Angela’s Ashes

Alan Parker’s film version of Angela’s Ashes points up what was wrong with the best-selling memoir by Frank McCourt on which it is based. I’ll be the first to admit that McCourt’s book was a good read, but what made it one was the wry humor and skillful writing, above all its sensitive ear for the sound of Irish-English. But in terms of substance it was sadly lacking. The movie struggles against this deficiency, but finally gives up and acknowledges that it has nothing to say to us except: “These people suffered.” And so they did too. But the fact by itself is not enough to sustain a 145 minute film.

Let’s not be in any doubt about the suffering. Limerick, Ireland in the 1930s was a hell of a place to live if, like Frank (Joseph Breen), you were a small boy and your father (Robert Carlyle) was an improvident drunk or absent. Frank’s mom, Angela (Emily Watson), warned that she could go to hell for saying that “God may be good for someone, somewhere, but He hasn’t been seen lately in the lanes of Limerick,” replies, “Aren’t I there already?” Well, no actually. But it doesn’t do for those of us who live in relative comfort in another country 60 years later to point that out. And the movie reminds us of what we are more likely to be able to forget amid the delights of McCourt’s prose: the extent to which the story’s impact depends on this kind of moral blackmail.

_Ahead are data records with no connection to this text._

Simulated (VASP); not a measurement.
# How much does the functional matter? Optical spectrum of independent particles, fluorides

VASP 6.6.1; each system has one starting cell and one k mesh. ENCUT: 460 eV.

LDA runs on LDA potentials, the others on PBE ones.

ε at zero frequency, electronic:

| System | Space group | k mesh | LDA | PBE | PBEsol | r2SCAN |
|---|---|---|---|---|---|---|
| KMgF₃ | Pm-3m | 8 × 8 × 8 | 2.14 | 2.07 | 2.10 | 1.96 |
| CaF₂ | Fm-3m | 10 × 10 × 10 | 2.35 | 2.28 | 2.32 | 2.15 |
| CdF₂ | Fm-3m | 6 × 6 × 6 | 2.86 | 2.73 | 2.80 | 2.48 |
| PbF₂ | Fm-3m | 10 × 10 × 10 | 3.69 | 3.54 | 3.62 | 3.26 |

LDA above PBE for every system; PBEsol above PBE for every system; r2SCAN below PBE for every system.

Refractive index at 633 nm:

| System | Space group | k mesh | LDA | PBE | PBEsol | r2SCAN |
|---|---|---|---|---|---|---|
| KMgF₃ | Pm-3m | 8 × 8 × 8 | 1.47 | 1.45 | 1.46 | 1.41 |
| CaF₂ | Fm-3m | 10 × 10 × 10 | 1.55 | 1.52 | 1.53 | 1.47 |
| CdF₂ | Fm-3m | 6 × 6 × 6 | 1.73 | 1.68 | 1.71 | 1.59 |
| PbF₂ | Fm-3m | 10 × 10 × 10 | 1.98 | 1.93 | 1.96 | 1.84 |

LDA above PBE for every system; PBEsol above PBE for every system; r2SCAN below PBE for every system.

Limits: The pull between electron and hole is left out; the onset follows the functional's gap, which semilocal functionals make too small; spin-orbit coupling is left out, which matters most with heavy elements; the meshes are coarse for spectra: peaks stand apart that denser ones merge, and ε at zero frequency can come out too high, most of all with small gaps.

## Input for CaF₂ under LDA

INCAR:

Parker’s earlier film, The Commitments (1991), was a livelier and more interesting meditation on being poor in Ireland. Here, despite a superlative cast and the considerable trouble he has obviously gone to to recreate the look and feel—even the look of the smell—of Limerick’s poorer neighborhoods in the 1930s, he just can’t get over the fact that nothing happens. Or rather, that the only thing that happens is that things keep getting worse until near the end when the adolescent Frank (Michael Legge) gets a job, saves his money and leaves for America, “where no one has bad teeth and everybody has a lavatory” and where, presumably, things get quite a lot better.

The best thing about the movie, as about the book, is the language. “In the name of the Father and the Son and the Holy Toast,” says hungry young Frank by way of blessing to a meal he seems unlikely to share. When he gets sick after his first communion, his grandmother cries: “Look what he did! He’s thrown up the body of Jesus. I’ve got God in me backyard!” A teacher at Frank’s school says, “Our Lord had no shoes. You don’t see him hanging on the cross, sporting shoes.” When, slightly older, he confesses a carnal sin, his confessor asks: “Was it with yourself or another or some class of beast?” Frank’s voiceover marvels: “This priest must have been from the country; he was opening up new worlds to me.” But, naturally enough, the language makes up a smaller part of the whole effect of the movie than it does of the book, and the rest of it makes the mistake of drawing out and milking the pathos, which overwhelms the humor here as it does not in the book.

As a result, there is too much of the besetting sin of Hollywood, which is an appeal to self-congratulation. We feel better ourselves for being able to pity poor young Frank and his family from a safe distance. “Dear God above, why do you want wee children to die?” has only a faint resonance for most of us (Thank Somebody), and so we can concentrate on our imperial mission of imposing on the past the emotional and cultural values of contemporary America. So Frank wistfully describes in voiceover his last glimpse of his father: “If I were in America, I could say: ‘I love you, dad.’ But in Ireland you could only say you love God, and babies and horses that win. Anything else is softness in the head.” Well, grumbles the curmudgeon, at least they had that going for them.